Question 9. Why after the discovery of the stone row and a request for a full survey to be conducted was this not carried out?
Further archaeological remains are known to have been damaged and others may have been destroyed. It seems inconsistent that on the one hand the Trust appear to be saying that the archaeology was invisible because it was covered in dense vegetation but now that this vegetation had been removed and it had been demonstrated that there was unrecorded archaeology in the area that they did not ask for this important work to be conducted. Cadw were also asked to explore this option and did not respond.

Detailed observations at the site entrance indicate that Cotswold Archaeology (90% of the time comprising a single member of staff) spent a maximum of 10 full days and five part days on the mountain between 17th January and 10th February. Most of their time was spent carrying out very limited watching brief work leaving no time for survey.


Question 10. Why is the explanation for Evaluation Trench 43 not consistent with the evidence?
The report states that the trench was “rapidly evacuated” on the discovery of two pieces of asbestos, yet the section drawing (below) is complete. How was this section drawn if the trench was rapidly evacuated? It must have been drawn before the asbestos was found suggesting that a decision had already been taken not to proceed any further.


Question 11. Why is the excavation strategy employed by Evaluation Trench 43 so curious?
By placing the trench along the line of pits rather than across it in the standard way for linear features the true character of the earthworks could not hope to have been established. This approach would be like trying to evaluate the complex defences of a hillfort by only digging a trench along the ditch and ignoring the rampart. Why was this unorthodox technique used?


Question 12. The mining pits extend into the area of Turbine 16 (see image below). Given that work was abandoned in Evaluation Trench 43 and this part of the heritage asset was also going to be destroyed why was no mitigation work carried out? (The image highlights some of the archaeological remains that were ignored during the evaluation).


Question 13. Why has machinery damaged a small part of the central line of mining pits?
The image below shows the fence dug into the edge of the mining pits. In the foreground the earthworks have been damaged despite their position beyond the permitted development area. If damage is being condoned beyond the fenced areas why was the archaeology within these areas not the subject of pre-development mitigation?


Question 14. Why was no mitigation work carried out on the part of the central line of mining pits affected by the new road?
The photograph below shows a large heap of spoil having been dumped on top of historic mining earthworks that weren’t investigated prior to their destruction.


Question 15. Why was no mitigation work carried out on the part of the northern line of mining pits affected by the new road?

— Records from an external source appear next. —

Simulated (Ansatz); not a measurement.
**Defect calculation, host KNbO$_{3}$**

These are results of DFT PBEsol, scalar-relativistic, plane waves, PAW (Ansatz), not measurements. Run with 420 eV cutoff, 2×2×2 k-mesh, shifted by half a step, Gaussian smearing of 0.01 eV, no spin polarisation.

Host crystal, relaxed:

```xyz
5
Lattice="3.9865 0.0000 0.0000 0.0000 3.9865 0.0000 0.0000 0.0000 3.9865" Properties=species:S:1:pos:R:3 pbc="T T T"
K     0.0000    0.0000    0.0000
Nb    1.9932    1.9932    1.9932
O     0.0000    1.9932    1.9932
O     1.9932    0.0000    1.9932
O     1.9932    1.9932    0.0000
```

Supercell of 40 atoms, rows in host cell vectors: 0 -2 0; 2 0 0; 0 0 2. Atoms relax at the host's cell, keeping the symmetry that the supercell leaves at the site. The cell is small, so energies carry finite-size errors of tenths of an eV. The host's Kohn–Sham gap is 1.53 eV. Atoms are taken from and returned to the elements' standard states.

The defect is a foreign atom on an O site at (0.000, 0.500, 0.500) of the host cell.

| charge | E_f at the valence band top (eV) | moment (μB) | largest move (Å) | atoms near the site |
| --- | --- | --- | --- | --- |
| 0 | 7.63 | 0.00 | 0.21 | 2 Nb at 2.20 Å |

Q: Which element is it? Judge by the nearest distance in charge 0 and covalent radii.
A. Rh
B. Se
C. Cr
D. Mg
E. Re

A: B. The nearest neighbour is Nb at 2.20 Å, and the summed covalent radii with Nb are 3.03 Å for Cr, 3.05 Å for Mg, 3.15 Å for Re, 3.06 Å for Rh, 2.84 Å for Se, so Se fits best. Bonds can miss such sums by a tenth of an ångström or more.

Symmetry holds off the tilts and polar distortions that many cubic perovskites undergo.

Question 16. Why has a fence post been inserted into the edge of a mound not recorded by the evaluation report at SN 6894910712 ?
The mound can be seen in the photograph below. It has the appearance of a previously undisturbed burial cairn. It now has a fence post inserted into its edge. In addition, note the digger track marks cutting into its surface. Assuming it is indeed a burial mound this is obviously not how the people of Carmarthenshire would wish to see the dead of any era treated and is certainly not appropriate practice.


Question 17. Why have the developers been permitted to dig a new drain (see below) to carry water from the new road across the stone row? This drain was cut after the row had been identified. It is clearly visible in the foreground. It is carrying water from the newly constructed road across the stone row (the position of which is being denoted by the ranging rod). The row will be damaged by this act. How could it possibly happen if the work is being closely monitored?


Question 18. Why have the developers’ vehicles been allowed to damage substantial areas beyond the permitted development area?
Here vehicle ruts associated with the development are shown damaging an historic bank and associated ditch….

…. and here further severe vehicle damage is evident in an area beyond the permitted development. (Any archaeology in the area will presumably have
been destroyed.)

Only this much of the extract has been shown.